But I Failed


“I wanted to _________________.  I wanted to______________________.  I wanted to _________________ so you would know I appreciated the time you spent on it.  

BUT I FAILED.  

It makes me feel so miserable that I couldn’t do that.  I didn’t let you know.............  And my wish didn’t come true.  I want to be perfect........I want ______________but I fail at that too.  Mom, I want the thing none can give sometimes.  You could call it wanting the impossible but the impossible won’t come and I want it so bad.  I wish things were different but that won’t come true either.”

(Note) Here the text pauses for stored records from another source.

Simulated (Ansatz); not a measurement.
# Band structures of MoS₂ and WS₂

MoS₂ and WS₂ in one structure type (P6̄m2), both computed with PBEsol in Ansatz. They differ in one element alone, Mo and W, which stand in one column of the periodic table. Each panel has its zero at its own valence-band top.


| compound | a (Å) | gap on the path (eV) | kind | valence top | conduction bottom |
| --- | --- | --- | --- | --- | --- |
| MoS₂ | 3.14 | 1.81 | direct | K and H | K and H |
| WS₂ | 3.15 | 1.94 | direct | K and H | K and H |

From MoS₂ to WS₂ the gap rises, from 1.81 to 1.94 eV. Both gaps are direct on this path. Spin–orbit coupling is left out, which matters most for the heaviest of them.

Close to midnight, I read the note on my pillow after a sweet and encouraging time with friends, old and new.  I read it so fast because it was almost like I knew the words that would follow the words I was reading.  I think I groaned, threw it on the bed at Jeff and walked out of the room.  I had conflict on the inside.  One part of me wanted to get her out of bed, hold her, sort all of this out with words into the wee hours of the morning, and the other part of me wanted to leave on a week long retreat so I could sort these same feelings I experience almost every day.  The other interesting thing is a book had just resurrected itself from the move stashing just a few days ago-- a book I never finished, Grace for the Good Girl:  Letting Go of the Try Hard Life by Emily P. Freeman.  Over the last couple of days, I had been reading it like I was in a race or something being so happy it had resurfaced.  The note on my pillow made me wonder if this was a trick or a test or something.

But no, I was holding her heart for the day in my hand.

BUT I FAILED.

But how had she failed?  Whom had she failed?  Had she failed at her agenda or had she failed to follow Christ?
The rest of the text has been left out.